Notwithstanding all the controversy swirling about its award (in 2010), its motivations (unclear), and its ethics (under heavy fire), the 2022 World Cup hosted by Qatar seems to have been a success. Despite severe constraints on pre- and post-match street sales, top sponsor Budweiser received ample editorial coverage, with sales burgeoning outside the host nation.

A string of unexpected underdog victories boosted audiences across the world, and led to a nail-biting final between the current titleholder (France) and a long-term contender (Argentina). The final viewership figures are not yet in, but are forecast to top a massive five billion – 45 % more than the 3.5 million watching the 1994 World Cup, hosted by the USA.

That sounds like a win for all nineteen World Cup sponsors, ranging from global household names like McDonald’s, Visa, and Adidas to local businesses like Qatar Airways and Qatar Energy. In fact, World Cup funding comes from seven FIFA World Cup sponsors, seven FIFA partners, and other backers in all five regions.

Women Moving onto the Pitch

The surging popularity of soccer is not limited to men’s games. Two decades after the young stars of Bend It Like Beckham (2003) shocked their screen families by pursuing their on-the-pitch dreams, women’s soccer is now a firm fixture on the major sporting events calendar.

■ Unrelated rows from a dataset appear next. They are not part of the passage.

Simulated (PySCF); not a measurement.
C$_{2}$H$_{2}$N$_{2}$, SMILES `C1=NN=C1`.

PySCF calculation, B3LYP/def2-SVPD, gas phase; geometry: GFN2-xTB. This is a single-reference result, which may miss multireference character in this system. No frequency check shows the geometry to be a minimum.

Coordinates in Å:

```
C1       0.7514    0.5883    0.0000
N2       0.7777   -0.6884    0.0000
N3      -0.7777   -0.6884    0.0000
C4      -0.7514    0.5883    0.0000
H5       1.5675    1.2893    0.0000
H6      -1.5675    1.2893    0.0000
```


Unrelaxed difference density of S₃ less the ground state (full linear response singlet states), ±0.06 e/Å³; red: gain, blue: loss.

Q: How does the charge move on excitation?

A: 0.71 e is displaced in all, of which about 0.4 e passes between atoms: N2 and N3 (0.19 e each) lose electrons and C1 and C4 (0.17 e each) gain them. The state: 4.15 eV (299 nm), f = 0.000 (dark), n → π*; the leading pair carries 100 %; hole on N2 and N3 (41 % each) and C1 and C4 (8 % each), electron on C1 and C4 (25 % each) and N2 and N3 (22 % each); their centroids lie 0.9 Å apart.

In 2019, 1.12 billion viewers tuned into Women’s World Cup matches, 56% higher than the 2015 final. Reflecting heavier investments in women’s soccer, this uptrend is expected to continue with the 2023 World Cup.

Hosted jointly by Australia and New Zealand, its line-up has expanded from 24 to 32 teams. Here’s why women’s soccer is drawing so much attention today:

  • Soccer is the most popular women’s sport worldwide, played by inspirational stars with headline-attracting names;
  • A four-time winner, the US is the Nº 1 side, but will face hot contenders from all over the world in 2023;
  • As a developing sport, women’s soccer provides a steady stream of rising stars, who make great budget-friendly brand ambassadors.

Takeaway: Hosted by the USA, the 2026 World Cup is opening up a vast range of largely untapped sports marketing opportunities for local businesses. Smart marketers are already exploring ways of getting into the ‘beautiful game’!